Choices and Consequences
George Catlin makes significant decisions and courageous choices in leaving his law practice and later his Philadelphia art career to journey far and wide through vast and pathless wild lands to pursue his mission of becoming the historian of American Indians.
He overcomes many obstacles and hazards and receives praise and acclaim for his paintings and writings documenting and interpreting the American West and its native peoples. His work is contemporaneous with the period of Indian removal, when most of the great eastern tribes are banished to the West but the western tribes are largely intact. Like many others, Catlin believes that Native Americans are a vanishing race. As it turns out, they've often adapted to changing conditions and survive today as vigorous living cultures.
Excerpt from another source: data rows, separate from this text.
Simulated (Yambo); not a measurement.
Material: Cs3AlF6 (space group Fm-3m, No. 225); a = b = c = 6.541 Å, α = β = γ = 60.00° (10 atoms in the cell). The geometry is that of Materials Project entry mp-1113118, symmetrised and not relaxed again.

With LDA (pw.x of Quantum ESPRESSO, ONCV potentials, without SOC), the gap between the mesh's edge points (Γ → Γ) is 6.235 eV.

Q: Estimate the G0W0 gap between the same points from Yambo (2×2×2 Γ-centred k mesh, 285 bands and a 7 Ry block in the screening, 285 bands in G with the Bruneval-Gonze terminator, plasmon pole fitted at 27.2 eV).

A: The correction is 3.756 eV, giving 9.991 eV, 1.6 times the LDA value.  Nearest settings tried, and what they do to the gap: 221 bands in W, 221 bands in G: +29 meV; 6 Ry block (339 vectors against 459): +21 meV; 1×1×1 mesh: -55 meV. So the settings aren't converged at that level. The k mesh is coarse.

I was very impressed, first of all, by Catlin's bravery. It takes a certain special kind of man—it takes an artist of true commitment to abandon the very safe niche that he had. He had been a lawyer. He had been a very successful artist. It wasn't that he was picking up and starting from the beginning. He was established already, and he left that safe berth to go West and follow this dream of recording the entire Indian culture of the West. In going to these lands, Catlin could not have anticipated what might have awaited him. He could have been in very serious danger, and really was, from time to time.
Indians as Individuals
Catlin's work is truly impressive and not simply in quantity. Many of the portraits are truly superb. I'm thinking of the very beautiful young Mandan girl, who has really been the basis of that legend that a white expedition of some kind very early on—Viking or whatever—got that far west and traversed North America and lived with the Mandan people, and that their blood shows in that portrait, and not the only one. That's extremely interesting. Also, Os-ce-o-lá, which I think is probably one of the best portraits of a human being that has ever been done in American art. There is so much said about Os-ce-o-lá that flows out of that tragic portrait, and the artistry of it, too, is superb. Catlin didn't always take that much pains. He wasn't always as precise and didn't feel it quite so deeply, but still there's a uniform excellence as far as I'm concerned. And what I particularly liked is that each person he paints is an individual. It isn't just a stereotyped Indian out there on the Plains. It's a man or a woman or a person or a child. He sees them as human beings. He does not see them from a racist point of view, even though he has racist habits of speech and everything that prevailed in the nineteenth century.
As a naturalist, I'm somewhat disturbed when Catlin just takes target practice on a grizzly bear when his boat is already safe and floating off the bank. That, I think, today would be looked on askance. But unfortunately sportsmen, so-called sportsmen, were doing this all through the nineteenth century and into the twentieth. They were shooting loads of buffalo simply for the tongues, or not at all, just slaughtering them, shooting them down from the trains. Prairie chickens, passenger pigeons—they were all were just slaughtered. And I think probably this is true of European culture all around the world—these huge bags of game. So Catlin wasn't doing anything that wasn't being done by everybody, and I'm sure he had no idea at the time that grizzly bears were becoming endangered. They were, at that time, very widespread everywhere. From the Great Plains to California they were a very common animal.